Class B Common Stock

Shares of the Company’s Class B common stock are issuable only in connection with the issuance of Class B units of SLP. When a vested or unvested Class B unit is issued by SLP, the Company will issue the holder one share of its Class B common stock in exchange for the payment of its par value. Each share of the Company’s Class B common stock will be redeemed for its par value and cancelled by the Company if the holder of the corresponding Class B unit exchanges or forfeits its Class B unit pursuant to the terms of the Second Amended and Restated Limited Partnership Agreement of SLP and the terms of the Silvercrest Asset Management Group Inc. 2012 Equity Incentive Plan (the “2012 Equity Incentive Plan”). The Company’s Class B stockholders will be entitled to one vote for each share held of record on all matters submitted to a vote of the Company’s stockholders. The Company’s Class B stockholders will not participate in any dividends declared by the Company’s board of directors. Upon the Company’s liquidation, dissolution or winding-up, or the sale of all, or substantially all, of its assets, Class B stockholders only will be entitled to receive the par value of the Company’s Class B common stock.

Revenue Recognition

Revenue is recognized ratably over the period in which services are performed. Revenue consists primarily of investment advisory fees, family office services fees and fund management fees. Investment advisory fees are typically billed quarterly in advance at the beginning of the quarter or in arrears after the end of the quarter, based on a contractually specified percentage of the assets managed. For investment advisory fees billed in advance, the value of assets managed is determined based on the value of the customer’s account as of the last trading day of the preceding quarter. For investment advisory fees billed in arrears the value of assets managed is determined based on the value of the customer’s account on the last day of the quarter being billed. Family office services fees are typically billed quarterly in advance at the beginning of the quarter or in arrears after the end of the quarter based on a contractual percentage of the assets managed or based on a fixed fee arrangement. Management fees from proprietary and non-proprietary funds are calculated as a percentage of net asset values measured at the beginning of a month or quarter or at the end of a quarter, depending on the fund.

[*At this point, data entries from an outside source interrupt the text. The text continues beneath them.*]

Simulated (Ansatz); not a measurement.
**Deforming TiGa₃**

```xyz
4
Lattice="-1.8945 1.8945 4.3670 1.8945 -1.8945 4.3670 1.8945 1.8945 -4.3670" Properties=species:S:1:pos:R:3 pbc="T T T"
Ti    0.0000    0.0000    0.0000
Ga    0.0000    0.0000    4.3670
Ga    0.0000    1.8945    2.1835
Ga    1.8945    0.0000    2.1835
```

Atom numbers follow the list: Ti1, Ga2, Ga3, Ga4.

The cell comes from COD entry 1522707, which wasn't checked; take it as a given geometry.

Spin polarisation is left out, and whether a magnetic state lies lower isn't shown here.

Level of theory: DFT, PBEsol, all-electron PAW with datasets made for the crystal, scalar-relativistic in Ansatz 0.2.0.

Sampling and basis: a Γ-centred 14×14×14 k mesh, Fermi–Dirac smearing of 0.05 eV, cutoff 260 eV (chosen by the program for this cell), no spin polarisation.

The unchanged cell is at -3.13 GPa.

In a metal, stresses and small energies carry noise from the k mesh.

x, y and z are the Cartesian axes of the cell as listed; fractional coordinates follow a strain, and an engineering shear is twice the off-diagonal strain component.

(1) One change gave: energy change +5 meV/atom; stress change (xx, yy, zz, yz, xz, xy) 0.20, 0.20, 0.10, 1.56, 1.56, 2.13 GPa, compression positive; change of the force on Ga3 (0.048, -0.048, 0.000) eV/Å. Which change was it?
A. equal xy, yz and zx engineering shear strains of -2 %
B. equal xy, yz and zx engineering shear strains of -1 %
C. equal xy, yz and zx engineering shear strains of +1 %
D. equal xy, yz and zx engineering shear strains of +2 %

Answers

The Company accounts for performance based revenue in accordance with ASC 605-20-S99, “Accounting for Management Fees Based on a Formula”, by recognizing performance fees and allocations as revenue only when it is certain that the fee income is earned

12


 

and payable pursuant to the relevant agreements, and no contingencies remain. Performance fee contingencies are typically resolved at the end of each annual period. In certain arrangements, the Company is only entitled to receive performance fees and allocations when the return on assets under management exceeds certain benchmark returns or other performance targets. The Company records performance fees and allocations as a component of revenue.

Equity-Based Compensation

Equity-based compensation cost relating to the issuance of share-based awards to employees is based on the fair value of the award at the date of grant, which is expensed ratably over the requisite service period, net of estimated forfeitures. The forfeiture assumption is ultimately adjusted to the actual forfeiture rate. Therefore, changes in the forfeiture assumptions may affect the timing of the total amount of expense recognized over the vesting period. The service period is the period over which the employee performs the related services, which is normally the same as the vesting period. Equity-based awards that do not require future service are expensed immediately. Equity-based awards that have the potential to be settled in cash at the election of the employee or prior to the reorganization related to redeemable partnership units are classified as liabilities (“Liability Awards”) and are adjusted to fair value at the end of each reporting period. Distributions associated with Liability Awards not expected to vest are accounted for as compensation expense in the Condensed Consolidated Statements of Operations.

Leases

The Company expenses the net lease payments associated with operating leases on a straight-line basis over the respective lease term including any rent-free periods. Leasehold improvements are recorded at cost and are depreciated using the straight-line method over the lesser of the estimated useful lives of the improvements (generally 10 years) or the remaining lease term.

Income Taxes

Silvercrest and SFS are subject to federal and state corporate income tax, which requires an asset and liability approach to the financial accounting and reporting of income taxes. SLP is not subject to federal and state income taxes, since all income, gains and losses are passed through to its partners. SLP is, however, subject to New York City unincorporated business tax. With respect to the Company’s incorporated entities, the annual tax rate is based on the income, statutory tax rates and tax planning opportunities available in the various jurisdictions in which the Company operates. Tax laws are complex and subject to different interpretations by the taxpayer and respective governmental taxing authorities. Judgment is required in determining the tax expense and in evaluating tax positions. The tax effects of an uncertain tax position (“UTP”) taken or expected to be taken in income tax returns are recognized only if it is “more likely-than-not” to be sustained on examination by the taxing authorities, based on its technical merits as of the reporting date. The tax benefits recognized in the financial statements from such a position are measured based on the largest benefit that has a greater than fifty percent likelihood of being realized upon ultimate settlement. The Company recognizes estimated accrued interest and penalties related to UTPs in income tax expense.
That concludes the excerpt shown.